Other works [21,22] employed multi-task models to boost the performance of periocular recognition systems. Ref. [22] proposed semantics-assisted convolutional neural networks (SCNN) to incorporate explicit semantic information (gender and eye side): two separate CNNs are trained on these two tasks (identification and semantic task), and in the end are joined to obtain more powerful feature representations or to perform score fusion. Similarly, Ref. [21] introduced an end-to-end biometric system, based on a multi-task architecture. The framework features a shared convolutional backbone and two separate, dedicated branches, one for biometric identification and one for soft biometric recognition. These branches are fused together for the final periocular recognition, while also predicting soft biometrics. However, the main disadvantage of these approaches is the need for annotated datasets with identity and soft biometric attributes, which are not always available. In addition, they tend to involve more parameters for the supporting tasks.

In Ref. [23], the authors proposed a two-branch deep learning model to analyse iris and periocular cues, and then fuse the corresponding predictions through a multilayer perceptron (MLP). The training procedure is rather complicated, as it requires several stages. In addition, the inputs to each branch require different pre-processing techniques and, as two CNNs are used, the system has more learnable parameters, which leads to longer inference times.

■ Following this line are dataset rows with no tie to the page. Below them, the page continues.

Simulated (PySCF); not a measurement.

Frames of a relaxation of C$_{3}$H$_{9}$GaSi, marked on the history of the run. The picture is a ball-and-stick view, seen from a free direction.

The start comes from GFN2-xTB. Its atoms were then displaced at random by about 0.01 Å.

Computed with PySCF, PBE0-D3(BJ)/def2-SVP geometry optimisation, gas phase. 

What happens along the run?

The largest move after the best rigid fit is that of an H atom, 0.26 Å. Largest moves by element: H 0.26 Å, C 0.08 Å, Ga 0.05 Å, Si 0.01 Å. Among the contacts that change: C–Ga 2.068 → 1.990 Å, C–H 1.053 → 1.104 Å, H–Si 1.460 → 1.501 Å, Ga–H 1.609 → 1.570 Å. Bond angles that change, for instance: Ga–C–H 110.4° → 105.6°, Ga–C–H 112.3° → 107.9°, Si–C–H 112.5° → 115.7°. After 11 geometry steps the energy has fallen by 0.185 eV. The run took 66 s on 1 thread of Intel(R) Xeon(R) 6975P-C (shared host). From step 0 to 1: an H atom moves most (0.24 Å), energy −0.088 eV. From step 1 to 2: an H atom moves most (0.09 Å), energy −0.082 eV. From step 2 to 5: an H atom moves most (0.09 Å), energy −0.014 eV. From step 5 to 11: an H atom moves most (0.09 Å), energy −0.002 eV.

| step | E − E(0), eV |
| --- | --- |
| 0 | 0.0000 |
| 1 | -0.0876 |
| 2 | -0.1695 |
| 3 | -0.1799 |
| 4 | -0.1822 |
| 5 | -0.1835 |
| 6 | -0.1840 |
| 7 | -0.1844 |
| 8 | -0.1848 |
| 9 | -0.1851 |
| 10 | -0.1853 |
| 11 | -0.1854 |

Ref. [24] designed a multimodal biometric system to exploit facial and periocular cues. The proposed model features a shared convolutional backbone, as well as two predictor branches to accommodate the two modalities. During training, additional loss functions are defined to decrease the distance between feature embeddings or periocular-face intra-subjects, while simultaneously maximising feature embeddings of the periocular-face inter-subjects. In Ref. [25] the authors proposed AttenMidNet, a lightweight CNN based on attention mechanisms. The building blocks of the architecture are the MCRS blocks that comprise a convolutional layer, a squeeze-and-excitation block [26], and a residual connection. Ref. [27] proposed a Siamese-like dual stream network, which analyses in parallel the left and right periocular regions of a subject, and then investigates the feature aggregation techniques of the two streams.

Table 1 provides a summary (features, highlight, brief methodology) of the related periocular recognition methods discussed in this section.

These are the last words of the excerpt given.